Project Conference 2009 continues through this week in Phoenix, AZ. As Microsoft prepares for the release of Project 2010, it’s a good time to reflect on some additional best practices that project managers should keep in mind when using their current version of Microsoft Project.
Know the Limitations of Critical Path Methodology – CPM was developed by the DuPont Corporation over 50 years ago as an effective method to identify activities with no tolerance for delay. You can use the Gantt Chart Wizard function to display the critical path in Microsoft Project. One significant limitation with the Critical Path Method is that it does not account for resource constraints, only task dependencies. Project managers who are dealing with limited resources often find that not all projects can be managed to the critical path schedule. Incorporating the Resource Leveling feature can help a project manager identify resource bottlenecks in addition to the critical path. Using the Leveling Delay column and the critical path helps to pinpoint which resources and tasks are the ones to focus on first when optimizing the schedule.

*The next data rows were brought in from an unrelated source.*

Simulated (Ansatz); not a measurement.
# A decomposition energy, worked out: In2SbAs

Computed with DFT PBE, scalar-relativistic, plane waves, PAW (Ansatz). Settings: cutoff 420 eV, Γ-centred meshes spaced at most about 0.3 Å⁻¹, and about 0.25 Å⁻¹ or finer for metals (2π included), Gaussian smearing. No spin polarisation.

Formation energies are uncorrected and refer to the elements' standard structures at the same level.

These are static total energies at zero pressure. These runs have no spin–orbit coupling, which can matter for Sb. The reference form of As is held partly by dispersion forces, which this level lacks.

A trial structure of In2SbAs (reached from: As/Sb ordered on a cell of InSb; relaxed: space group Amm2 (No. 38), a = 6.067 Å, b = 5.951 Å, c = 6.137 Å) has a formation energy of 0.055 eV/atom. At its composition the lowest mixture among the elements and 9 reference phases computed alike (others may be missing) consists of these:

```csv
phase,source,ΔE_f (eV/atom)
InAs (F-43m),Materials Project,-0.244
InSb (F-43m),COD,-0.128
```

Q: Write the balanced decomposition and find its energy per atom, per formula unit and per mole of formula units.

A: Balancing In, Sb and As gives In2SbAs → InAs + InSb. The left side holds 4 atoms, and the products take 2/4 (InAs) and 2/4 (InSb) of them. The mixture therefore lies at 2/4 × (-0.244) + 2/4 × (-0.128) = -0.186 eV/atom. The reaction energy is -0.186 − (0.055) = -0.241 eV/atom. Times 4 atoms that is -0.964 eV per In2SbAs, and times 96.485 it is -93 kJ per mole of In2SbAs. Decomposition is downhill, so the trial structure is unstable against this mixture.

Learn to Compress Schedules Effectively – Project managers are always trying to save time and often utilize many schedule compression techniques. It’s important to practice each technique in Microsoft Project in order to become as efficient as possible when optimizing the timeline. One of the best places to start optimizing is in resource reassignment. When working in a resource constrained environment, reassigning a leveled critical task to an available resource is a great way to save time. Other compression techniques include applying concurrency (negative lag in Microsoft Project) and shortening duration. Both of these methods should include documentation (I always recommend on Task Notes) to identify the assumption(s) made in order to fast track or crash the activities.
Achieving Consensus and Understanding Baselines – This is always an interesting topic. Saving a baseline in Microsoft Project is a simple mouse click – a 5 minute feature review to go over the menu command and which fields are affected. But it represents a fundamentally important point – the consensus achieved between project sponsor and the team over what will be delivered, who will do the work and what is the agreed upon schedule and budget. The project manager is responsible for reaching this agreement as a result of the project planning process. Setting a baseline essentially takes a snapshot of the planning data and saves it for future reference in the tracking and control phase of the project. The importance of this step within the process of using the tool cannot be understated.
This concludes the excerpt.